A bankruptcy court judge in Delaware has cleared the path for Cloud Peak Energy Corp. to potentially pay millions of dollars in back taxes and fees.

Whether that translates to Campbell County collecting an $8.3 million payment the company missed May 10 could be unlikely, said Rob Godby director of the Center for Energy, Economics and Public Policy at the University of Wyoming.

“Does this motion mean the taxes will get paid? Not necessarily,” he said. “But it does mean that they could get paid.”

Tuesday’s ruling was part of the court’s granting a rash of motions that accompanied Cloud Peak Energy’s Chapter 11 bankruptcy filing and clears the way for the company to continue to pay vendors, employees, and taxes and fees as they come due during the course of business.

The company estimates it has $62 million in accrued taxes and fees, with $12.7 million due within 21 days of filing for bankruptcy.

The motions are standard in a bankruptcy and protect the value of Cloud Peak’s assets, namely its mines, Godby said.

“If they don’t pay those, then you potentially could have (the state or county) start seizing equipment or putting it up for auction to get their money and that could affect the ability to do business,” he said, adding that’s an unlikely scenario.

The big question for Campbell County is whether it will see any or all of that $8.3 million or millions more from production in 2018 and the first five months of 2019, which aren’t yet due. Based on previous production reports and tax bills, that could conservatively come to at least another $25 million.

The county’s $8.3 million payment was due by the end of business May 10. Because Cloud Peak’s bankruptcy filing was made the same day hours before the end of the day, that tax is considered a financial liability of the bankruptcy and doesn’t have to be paid under the motion granted Tuesday.

Because counties collect ad valorem taxes on production on an 18-month delayed schedule, Cloud Peak’s bankruptcy could be resolved before another payment comes due, Godby said.

“The bottom line is, it’s possible that the bankruptcy could be resolved before the county has another payment due and the county is still as uncertain as to when, or if, that could happen,” he said.

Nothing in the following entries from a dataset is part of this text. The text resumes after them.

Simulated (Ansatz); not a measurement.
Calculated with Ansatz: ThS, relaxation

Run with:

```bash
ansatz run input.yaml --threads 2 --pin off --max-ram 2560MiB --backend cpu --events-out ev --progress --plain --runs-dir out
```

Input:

The company also pays state severance taxes on the coal it produces, but those are due monthly, which means those taxes have been collected throughout the process and will likely continued to be paid under the motion, Godby said. At $55.8 million, production and severance taxes make up the bulk of Cloud Peak Energy’s accrued tab.

Whether paying any outstanding taxes or fees will be part of any sale of the company’s assets also is anybody’s guess, Godby said. Because Cloud Peak intends to sell its assets and not emerge from bankruptcy as a viable business, it’s possible a buyer could assume some, all or none of that debt.

In the case of Alpha Natural Resources, which went through Chapter 11 reorganization in 2015, the company spun off its Powder River Basin mines, Eagle Butte and Belle Ayr, into another company, Contura Energy. Contura didn’t assume the outstanding tax debt and the county had to sue Alpha to collect $19 million in back taxes. After a couple of years of legal wrangling and the county spending $1 million in legal fees, Alpha settled and paid all but $4 million it owed.

With Cloud Peak, however, if it sells its assets and doesn’t emerge as a company after bankruptcy, there may not be anyone left for the county to go after for those millions of dollars, Godby said.

“The real importance in all this is for the coal mines to continue operating after all this is done,” he said. “It’s never a pleasant process to watch a bankruptcy, especially for those folks dependent on that company.”

What’s next?

A June 26 deadline has been set to submit bids for Cloud Peak’s assets, which basically are its three Powder River Basin mines, Antelope and Cordero Rojo in Campbell County and Spring Creek in Montana.

The bidding process is closed, Godby said, and it’s unlikely anyone will know much about the bids until after they’re in and an auction is held a few days after the bid deadline.